A new look at the plastic problem
A friend recently posted the following update on social media.
This statement is true. However, the reality is much more complicated. At the surface, bottled water companies appear to be selling health and wellness. They are promoting a healthy alternative to sugary drinks. However, what they are really selling is convenience. They want people to buy a bottle of water because it’s a healthy beverage alternative, but they are also readily available when we need them. This accessibility brings us comfort. We can have a healthy bottle of water whenever we want to! We are addicted to the convenience of plastic water bottles.
Steps forward are not enough
The bottom line is that we need to address our plastic problem. Recycling which was once promoted as a sustainability solution is really just a smoke and mirror charade. With the changes to China’s recycling policy, the National Sword Policy, the global market for recycling has gone through a drastic shift and exposed the uncomfortable truths about recycling. It’s no longer “convenient” to send our recycling to China or other countries for that matter. Even if recycling is accepted, the quality of the materials is being scrutinized. This means what we send to be recycled must be cleaner and less co-mingled with non-recyclable materials. No longer can we mindlessly place dirty containers and bottles into our blue bins. Non-recyclable materials such as straws and styrofoam cannot be included, and our blue bins must not be used as trash receptacles. Recycling isn’t a convenience anymore. Even our behaviors around recycling are rooted in convenience.
Look for similar situations
If convenience has led us to think of our behaviors as an addiction, then we can look at how other addiction issues have been targeted. Smoking is an interesting comparison to look at. Between the 1940s and the 1970s, the percentage of Americans who smoked was around 45%. Since then, that number has been dropping. In 1980, it was below 30%, and in 2018, the number dropped to 16%.
This decline was promoted by changes in the way people were taught about the tobacco industry’s marketing efforts. People were five times likely to quit if they understood how deceptive marketing strategy was designed to make then want to smoke. Ongoing demarketing strategies promote anti-smoking social norms.
The combination of behavioral understandings and emphasis on social norms, with government regulations, and taxes helped bring the smoking numbers to a historic low in 2018. Smoke-free workplaces, bars, and restaurants create environments that are socially easier for people to quit smoking. The focus of linking marketing and social norms to influence behavioral change is the focus here.
Despite all the work that’s being done to get people to stop smoking, there are 38 million American adults still smoking in 2018. Plastics will not go away either, but we can drastically reduce the amount of plastic that is being used and promote a better understanding of its lifecycle.

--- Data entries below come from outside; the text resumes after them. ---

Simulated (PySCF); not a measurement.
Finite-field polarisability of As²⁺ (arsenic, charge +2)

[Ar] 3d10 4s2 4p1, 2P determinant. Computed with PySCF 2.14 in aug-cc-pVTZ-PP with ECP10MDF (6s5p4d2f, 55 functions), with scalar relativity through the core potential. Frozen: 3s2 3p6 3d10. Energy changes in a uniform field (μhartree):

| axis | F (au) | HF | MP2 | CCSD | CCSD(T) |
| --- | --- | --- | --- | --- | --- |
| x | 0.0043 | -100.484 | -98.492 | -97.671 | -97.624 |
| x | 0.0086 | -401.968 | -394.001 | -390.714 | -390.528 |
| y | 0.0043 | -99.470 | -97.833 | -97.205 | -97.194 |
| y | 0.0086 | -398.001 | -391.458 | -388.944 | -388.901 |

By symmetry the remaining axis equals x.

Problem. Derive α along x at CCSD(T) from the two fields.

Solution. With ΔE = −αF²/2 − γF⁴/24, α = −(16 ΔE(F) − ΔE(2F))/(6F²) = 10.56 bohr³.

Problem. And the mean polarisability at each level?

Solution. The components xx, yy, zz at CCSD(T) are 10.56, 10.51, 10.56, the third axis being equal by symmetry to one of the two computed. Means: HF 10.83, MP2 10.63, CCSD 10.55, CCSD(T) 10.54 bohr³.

Looking at plastic in a different light
If we want to solve our addiction to plastic, we need to change the way we look at convenience. The behaviors around our addiction to convenience are not being addressed. Current climate change and waste management messaging tries to shame us into changing our behaviors. We’re overloaded with pictures of dead whales with their belly full of plastics and beaches covered in plastic products pictures. There’s data about the amount and weight of plastic everywhere. However, this doesn’t seem enough to change people’s behaviors toward single-use plastic products. What do we need to do to ween ourselves away from all the conveniences that plastics bring to us? We need a new way to look at the problem.
We need to design new and different experiences, so we can learn and understand what it means to be addicted to convenience. We know that shaming addicts into change aren’t an effective method to change behaviors. We work to reconnect drug addicts to society, instead of shaming them. This is how we need to treat our addiction to convenience.
Designers need to lead the path forward. Designers are the ones that create experiences that influence people. They have been an integral part of the process that has created a culture that expects instant gratification and conveniences at all costs. Whether we are calling for an Uber, ordering dinner through Seamless, or looking for something to watch on Netflix, we’re accustomed to being provided an experience that’s designed for our convenience. We treat convenience as an inalienable right, and the economics of the experience economy is more than happy to keep promoting the addiction.
The bottom line: design is a process that influences an intentional behavior change towards a user. If we’re going to change our behaviors towards single-use plastics, we need to design a different way to approach convenience. Our design process needs to focus on being less evil towards people. Maintaining business growth is essential, but designers need to have a better understanding of the unintended consequences of the experiences they are designing.
We’re currently focused on the low hanging fruit to solve the plastic problem. Banning plastic bags and straws are certainly a step forward, but they are a tiny percentage of the problem. In the end, to solve this wicked problem, we need to focus on behaviors that caused it. Marketers, strategist, and educators need to come together with ethnography and psychographic data to create messaging that educates and resonates with people. Business, as usual, will not save us. It’s time to rethink how we perceive and discuss the challenges that we face. A design process that links research with a creative process to formulate new perspectives can change the conversation and spur new ways to think of a problem. In an increasingly complex world, this is the process that we need to keep pace with the speed of change and solve the most wicked problems. Let’s use the design process for good and not evil.